What ‘The Wandering Earth’ Says About Chinese Sci-Fi
The hit Chinese science fiction film “The Wandering Earth” dominated this year’s Lunar New Year box office, raking in over 2 billion yuan ($296 million) in less than a week. Audience reactions to the movie, which is based on a short story by Liu Cixin, have so far been largely positive, and the movie currently has a score of 7.9 out of 10 on the review site Douban.
Although “The Wandering Earth” is not China’s first attempt at producing a sci-fi blockbuster, there’s no doubt that the genre has traditionally been dominated by European and American productions. And while several Chinese sci-fi authors, including the Hugo Award-winning Liu, have made names for themselves in recent years, many feel that the country’s film industry has lagged behind. The success of “The Wandering Earth” is therefore an important step toward challenging the notion that China is incapable of producing popular or good sci-fi fare.

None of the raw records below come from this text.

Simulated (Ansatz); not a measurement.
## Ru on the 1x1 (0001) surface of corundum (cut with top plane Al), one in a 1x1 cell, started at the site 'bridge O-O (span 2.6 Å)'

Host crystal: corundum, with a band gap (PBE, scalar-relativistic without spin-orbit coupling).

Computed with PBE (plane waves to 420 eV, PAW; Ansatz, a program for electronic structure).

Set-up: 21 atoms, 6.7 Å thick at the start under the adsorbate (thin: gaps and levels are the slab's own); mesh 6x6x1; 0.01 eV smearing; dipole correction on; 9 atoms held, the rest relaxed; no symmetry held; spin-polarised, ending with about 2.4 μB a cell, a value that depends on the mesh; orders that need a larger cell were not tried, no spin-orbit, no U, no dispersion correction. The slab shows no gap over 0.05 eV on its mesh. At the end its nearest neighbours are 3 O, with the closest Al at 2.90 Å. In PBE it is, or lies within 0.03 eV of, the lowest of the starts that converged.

As a sci-fi author myself, I have particular reason to be excited about the film’s box office — not to mention the filmmakers’ success in condensing Liu’s labyrinthine plotting into a compact sci-fi disaster story peppered with Hollywood-quality visual effects. More than that, however, I hope “The Wandering Earth” finally signals the global arrival of truly “Chinese” sci-fi. Indeed, in my view, director Guo Fan’s greatest achievement lies in how he solved a problem that has plagued Chinese science fiction movies for years: how to naturally integrate Chinese culture and sentiments into a genre that has been dominated by the West for over a century.
The plot of Guo’s “The Wandering Earth” adaptation is, like many of Liu’s stories, complex, broadly imaginative, and stuffed with extreme scenarios and existential choices. The tale takes place in a bleak future, at a time when the expansion of the sun threatens to engulf the earth. Humankind decides to respond by building massive thruster engines on the planet, capable of pushing the earth out of its current orbit and into the depths of the universe, in hopes of reaching a more habitable solar system. When the planet instead gets trapped by Jupiter’s gravitational field, however, the crew of an orbiting space station must decide whether to abandon the earth in order to preserve something of humanity, or sacrifice their own lives in a low-probability attempt to free their homes from Jupiter’s pull.
Chinese audiences’ understanding of science fiction is largely based on Western imports like “Avatar,” “Interstellar,” and “2012.” This makes sense: Modern science fiction as a genre originates in the Industrial Revolution and early 19th century Europe, while its visual language owes much to the American film and television industry. A relative latecomer to both contemporary sci-fi and effects-heavy blockbusters, China’s film industry has struggled to match Hollywood’s output and quality, which is why it was nice to see “The Wandering Earth” buck these trends. But I believe the film’s popularity with domestic audiences is about more than its successful use of a big budget and cutting-edge technology to ape Hollywood: Guo’s film is an ode to Chinese values and the country’s growing self confidence.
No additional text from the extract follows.